At the recent Golf Inc. Conference at the Camelback Inn & Resort in Scottsdale, Ariz., Jeff Silverstein, president of I.R.I. Golf Group, offered some blunt opinions about how the standard operating model for many courses is making it difficult for them to control costs.
Here are some of the things Silverstein had to say about this critical issue:
"I think it's time that the owners of golf courses start taking responsibility for the fact that the associations and the employees that are working at our golf courses have actually taken a stronghold in the industry. The Golf Course Superintendents Association [of America], the USGA as an advisor to our clubs [and] the PGA of America have set standards that the owners have allowed to be set, that have created an expectation from our customer base, that has made, in most cases, the viability and the investment in golf, not very strong.
"In a place like Arizona where your water costs are rising significantly, and your labor costs, your fertilizer costs, are going up, you need to start taking a look at alternative ways to run your facilities. Do you need an $85,000 head professional in your golf shop? Do you need a Class A certified superintendent? Do you need to have fertilizer put down four times a year? You need to take a look at all of those things.

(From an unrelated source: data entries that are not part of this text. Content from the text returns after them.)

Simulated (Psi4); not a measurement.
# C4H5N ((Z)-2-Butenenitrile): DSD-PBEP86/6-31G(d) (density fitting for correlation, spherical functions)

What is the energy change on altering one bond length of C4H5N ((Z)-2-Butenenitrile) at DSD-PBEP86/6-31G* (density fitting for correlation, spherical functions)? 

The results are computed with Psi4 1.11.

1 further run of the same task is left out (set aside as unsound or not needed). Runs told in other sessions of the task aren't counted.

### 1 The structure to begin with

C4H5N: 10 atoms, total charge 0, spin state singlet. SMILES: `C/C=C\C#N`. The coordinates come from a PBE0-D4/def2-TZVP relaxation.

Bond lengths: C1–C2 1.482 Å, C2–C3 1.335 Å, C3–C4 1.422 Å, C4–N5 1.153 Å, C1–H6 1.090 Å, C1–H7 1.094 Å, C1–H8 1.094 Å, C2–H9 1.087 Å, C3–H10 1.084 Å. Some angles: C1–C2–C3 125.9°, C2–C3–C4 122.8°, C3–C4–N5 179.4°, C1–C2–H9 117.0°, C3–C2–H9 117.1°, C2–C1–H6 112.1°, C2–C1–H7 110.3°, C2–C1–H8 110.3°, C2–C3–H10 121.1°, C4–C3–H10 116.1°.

"If we're going to survive as an industry, we're going to have to stop doing things status quo, because too many golf courses have been built that shouldn't have been built and too many golf courses have been purchased for economic reasons that are different than just the operation of that golf course.
"Back in the late '70s and early '80s, when we operated golf courses, our average operating margin at a public golf course was north of 42 percent. Over 50 percent of our portfolio had a 51 percent net operating percentage. We're now in the low 30s. We only have one part of our portfolio that's still in the 40s, in North Carolina. Here in Arizona, we're lucky to be in the high 20s.
"If that continues, the viability of owning these golf courses is not going to be something that we all want to have and the game of golf will be threatened by it. I think we need to all take a look at how we go about operating these golf courses so that we can grow the game of golf and make it a good business."